Automatically revoking beneficiary designations on legal separation can lead to plan errors, IRS advises

Automatically revoking a participant’s designation of his or her spouse as beneficiary when the participant is legally separated may cause a plan to violate the spousal death benefit rules, according to the IRS.

Waiver rules

A qualified retirement plan must provide that it will pay at least 50% (100% for profit-sharing plans) of a participant’s death benefits to the participant’s current spouse, unless the participant has waived this spousal benefit, with his spouse’s consent. These rules (the qualified pre-retirement survivor annuity (QPSA) rules) apply regardless of whom the participant designates as his beneficiary.

Automatic revocations

Some plans are written to automatically revoke a participant’s spousal beneficiary designation when the participant divorces or is legally separated. However, the IRS advises that “legal separation” only eliminates the requirement that a participant obtain spousal consent to waive the spousal death benefit and name another beneficiary. The separated spouse must still receive the spousal death benefit unless the participant has:

(1) waived the death benefit; and
(2) specifically designated another beneficiary.

The IRS points out that, although a legally separated participant can waive the spousal death benefit without spousal consent, a plan’s automatic revocation language, by itself, doesn’t satisfy the waiver rules. Automatically revoking a beneficiary designation, therefore, has no effect on the legally-separated spouse’s rights to death benefits under the QPSA rules.

A plan’s automatic revocation language is often misunderstood as eliminating a legally-separated spouse’s right to death benefits, and may cause a plan administrator to pay death benefits to the wrong person, the IRS notes.

Plan language

In order to prevent plans from paying death benefits to the wrong parties, the IRS said that it will no longer permit pre-approved plans to contain provisions that automatically revoke a participant’s spousal beneficiary designation upon legal separation.

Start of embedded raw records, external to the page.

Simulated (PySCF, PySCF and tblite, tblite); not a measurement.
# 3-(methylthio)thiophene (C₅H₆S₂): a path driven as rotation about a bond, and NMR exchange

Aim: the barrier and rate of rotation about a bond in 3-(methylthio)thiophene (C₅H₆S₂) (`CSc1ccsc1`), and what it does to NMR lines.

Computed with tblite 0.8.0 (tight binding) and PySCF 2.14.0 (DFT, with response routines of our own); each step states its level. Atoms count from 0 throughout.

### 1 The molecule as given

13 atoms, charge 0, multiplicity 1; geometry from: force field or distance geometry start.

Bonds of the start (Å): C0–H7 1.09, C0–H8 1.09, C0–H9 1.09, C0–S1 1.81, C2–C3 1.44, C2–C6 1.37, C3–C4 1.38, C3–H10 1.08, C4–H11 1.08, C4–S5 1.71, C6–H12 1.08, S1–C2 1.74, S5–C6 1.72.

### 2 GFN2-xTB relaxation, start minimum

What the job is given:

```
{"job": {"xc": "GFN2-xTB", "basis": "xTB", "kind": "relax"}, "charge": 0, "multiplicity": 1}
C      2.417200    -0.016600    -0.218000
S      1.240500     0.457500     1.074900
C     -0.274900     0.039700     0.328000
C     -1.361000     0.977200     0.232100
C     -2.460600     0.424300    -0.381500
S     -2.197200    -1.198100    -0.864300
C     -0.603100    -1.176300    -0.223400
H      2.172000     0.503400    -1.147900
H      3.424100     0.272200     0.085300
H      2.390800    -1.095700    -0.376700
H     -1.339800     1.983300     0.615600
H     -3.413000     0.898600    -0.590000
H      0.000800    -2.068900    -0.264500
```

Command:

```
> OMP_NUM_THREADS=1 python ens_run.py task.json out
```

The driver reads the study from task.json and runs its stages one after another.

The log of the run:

Individually designed plans must either eliminate this language or clarify that the revocation does not affect the spouse’s rights to the QPSA death benefits. For example, a pension plan that provides that the spouse is entitled to 50% of a participant’s benefit, but allows the participant to designate a different beneficiary for the rest, must specify that the revocation only affects the beneficiary of the remaining 50%.

Retirement plans may continue to provide that if participants get a divorce, their designation of their former spouse as plan beneficiary is automatically revoked, the IRS said.